In one evening, I created a simple utility that extracts the Natural Language Processing chat for a year and a half – there are 65,000 messages, and converts it into question-answer pairs with semantic search available. Clicking on a search result (on the left) opens the dialogue in the chat. The messages that are responses to the question are highlighted. And at the top, the original phrasing of the question is highlighted as well.
How it works: the system assumes that people mainly reply to messages that are relatively close in the past. If several replies are made to one message, then it is likely useful and caught the interest of others in the chat. The system takes messages starting from the one many have replied to, ending with the last in the reply-to chain – and among such messages, it selects those that have at least 3 reply-tos to the original question. In essence, it cuts a piece from the chat starting with a popular question so that after the bottom cut, most likely, irrelevant content follows. Such blocks can overlap each other – for example, if someone asked a question while others were replying to something else.

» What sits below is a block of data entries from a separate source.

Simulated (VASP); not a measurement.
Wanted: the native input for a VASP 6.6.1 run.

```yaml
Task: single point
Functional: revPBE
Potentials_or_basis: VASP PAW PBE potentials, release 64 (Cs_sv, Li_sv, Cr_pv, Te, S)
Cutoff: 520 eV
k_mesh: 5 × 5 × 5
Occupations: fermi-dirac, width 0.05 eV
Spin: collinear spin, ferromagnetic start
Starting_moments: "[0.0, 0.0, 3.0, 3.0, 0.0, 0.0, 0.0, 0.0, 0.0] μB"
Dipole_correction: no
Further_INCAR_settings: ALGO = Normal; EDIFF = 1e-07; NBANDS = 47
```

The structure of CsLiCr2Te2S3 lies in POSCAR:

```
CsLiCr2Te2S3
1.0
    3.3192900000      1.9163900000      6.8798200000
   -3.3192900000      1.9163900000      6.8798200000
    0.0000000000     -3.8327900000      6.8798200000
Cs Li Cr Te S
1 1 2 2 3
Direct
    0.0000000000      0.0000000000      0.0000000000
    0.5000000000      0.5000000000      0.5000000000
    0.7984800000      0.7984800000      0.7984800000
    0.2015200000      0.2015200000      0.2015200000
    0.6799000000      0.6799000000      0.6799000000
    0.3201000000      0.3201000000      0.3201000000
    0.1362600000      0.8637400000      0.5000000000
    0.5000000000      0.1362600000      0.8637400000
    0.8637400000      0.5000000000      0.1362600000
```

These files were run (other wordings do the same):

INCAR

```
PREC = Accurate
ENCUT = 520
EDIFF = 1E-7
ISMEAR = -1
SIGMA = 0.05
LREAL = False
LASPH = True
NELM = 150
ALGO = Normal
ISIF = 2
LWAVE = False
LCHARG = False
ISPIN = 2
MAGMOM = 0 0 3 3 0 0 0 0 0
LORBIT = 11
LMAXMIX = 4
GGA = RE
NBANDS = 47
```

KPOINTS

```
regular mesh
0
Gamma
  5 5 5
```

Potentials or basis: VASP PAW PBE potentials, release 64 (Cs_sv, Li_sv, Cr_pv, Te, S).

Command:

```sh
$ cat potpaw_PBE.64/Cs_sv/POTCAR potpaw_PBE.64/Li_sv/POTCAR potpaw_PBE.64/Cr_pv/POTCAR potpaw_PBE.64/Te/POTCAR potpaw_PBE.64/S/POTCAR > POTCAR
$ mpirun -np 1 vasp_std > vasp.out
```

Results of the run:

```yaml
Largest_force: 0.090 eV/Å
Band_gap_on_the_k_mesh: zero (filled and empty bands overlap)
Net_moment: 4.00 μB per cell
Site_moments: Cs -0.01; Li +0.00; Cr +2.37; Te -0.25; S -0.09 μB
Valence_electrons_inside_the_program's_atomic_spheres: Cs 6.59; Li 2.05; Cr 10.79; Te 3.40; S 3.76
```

So, if user A asked what the weather was like, and they received answers like “good,” “bad,” “rain,” and there were five messages without a reply-to, and then someone replied to “rain” with the question “why rain”, and five more people replied to this question, then the first question about the weather makes it into the system – the piece ends with 13 messages.
Afterwards, these pieces are summarized into question-answer pairs.
It turns out quite cool.
P.S. In the screenshot, the search query has nothing to do with the search result because I foolishly took the screenshot after I changed the query but before I hit send.